Last Wednesday morning, I walked over to my computer, as I do each morning . . . to check my e-mails before leaving for work.
The first thing I noticed was the computer had been “reset.”
Yes, the folks at Microsoft reached out (over the Internet) and added some security software protection updates to my computer.
There was a message in the lower right-hand corner of the screen telling me Microsoft had installed a critical Windows XP update and this update required my computer to be reset.
No, Microsoft is not the “Big Brother” George Orwell was talking about in his book . . . at least that is what I say to myself so I can sleep at night.
Yes, I still use the Windows XP operating system that came with my computer. For now, I do not see the immediate need for me to update to the newly-released Vista operating system.
I am, however, working on a future column where I would like to address the pros and cons concerning whether to upgrade to Vista or if it would be smarter to wait until I buy my next computer.
A new computer with the Vista operating system preinstalled means all the software applications and programs on it would already be “Vista compatible.”
Rest assured, your humble columnist will do his homework for this future column.
I would like to mention, while we are on the subject, that my youngest son, Andrew, is using the Vista operating system on his new computer without any problems (that I am aware of). He likes the speech recognition program that comes with Vista, which allows interaction with his computer just by talking to it.
By using voice commands, he is able to dictate documents and e-mails, start and switch between software programs, control the Vista operating system, and even fill out forms on the Internet. He demonstrated this for me and, I must admit, it was amazing.

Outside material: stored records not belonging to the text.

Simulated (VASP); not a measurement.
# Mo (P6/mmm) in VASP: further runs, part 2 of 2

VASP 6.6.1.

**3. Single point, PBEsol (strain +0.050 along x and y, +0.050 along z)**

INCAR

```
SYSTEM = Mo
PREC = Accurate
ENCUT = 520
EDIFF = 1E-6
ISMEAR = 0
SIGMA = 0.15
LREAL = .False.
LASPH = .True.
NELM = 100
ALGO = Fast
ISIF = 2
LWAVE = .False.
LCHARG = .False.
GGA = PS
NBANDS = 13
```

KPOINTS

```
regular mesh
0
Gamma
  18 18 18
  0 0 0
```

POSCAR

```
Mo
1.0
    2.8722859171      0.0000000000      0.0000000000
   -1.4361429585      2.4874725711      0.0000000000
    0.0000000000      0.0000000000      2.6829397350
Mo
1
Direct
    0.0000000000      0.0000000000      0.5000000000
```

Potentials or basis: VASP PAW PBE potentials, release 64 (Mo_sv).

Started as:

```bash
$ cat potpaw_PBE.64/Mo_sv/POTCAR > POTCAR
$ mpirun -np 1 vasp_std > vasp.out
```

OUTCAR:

And now back to this week’s topic.
My home computer Internet connection is “always on” so the Microsoft update program runs automatically. I do not have to worry about remembering to get the updates.
Before I had a dedicated Internet connection, I used a telephone line for my dial-up access to the Internet.
A few years ago, in order for me to get the Microsoft updates downloaded onto my computer, I needed to access and run the Microsoft update program. I normally ran this once a week.
Getting back to this critical security update, I found out that the update removed a dangerous bug in Windows XP.
This security update is also applicable to the Windows Server 2000 operating system, as well.
However, Microsoft said this critical update did not apply to the Windows 2000 or the new Vista operating systems.
Microsoft gave this serious security fix its most urgent “critical” rating.
The update installed was the Microsoft MS07-061 and is, for the most part, “critical” because the fault it repairs has been seen in “Web-based attack code.”
The Microsoft web site described this threat in their Security Bulletin MS07-061 as a “ . . . critical vulnerability in Windows URI [Unique Resource Identifier] handling [which] could allow remote code execution.”
A perceptively high tech computer programmer could use this window of vulnerability to take over a computer that did not have this newly updated protection fix or “patch.”
Some individuals have misunderstood the term computer “hacker.” A computer “hacker” is actually defined as a highly talented computer programmer who seeks to gain unauthorized access to computer systems without malicious intent to change or destroy anything on the computer. It is a challenge. They just want to test their computer programming talents.
The computer “cracker,” on the other hand, will take advantage of this latest security vulnerability using the Windows Internet Explorer 7 web browser and possibly other vulnerable programs.
A computer cracker not only wants to gain illegal access to a computer, but also has malicious intent to cause damage to that computer system as their goal.
A cracker would do this in order for them to do things such as stealing passwords, deleting information, or using the computer they are controlling to send out spam e-mails.
To see if your Windows personal computer has all the current Microsoft updates and fixes, visit http://update.microsoft.com/microsoftupdate.
Windows users can visit this web site to get the latest updates and have them downloaded to their computer.
My computer is set to receive security and critical software updates, or “patches,” automatically. On your computer, go to the settings in the Microsoft Windows Control Panel and turn on the “Automatic Updates.” Now when you are connected to the Internet, Windows will automatically find and install any high-priority software updates for your computer as needed.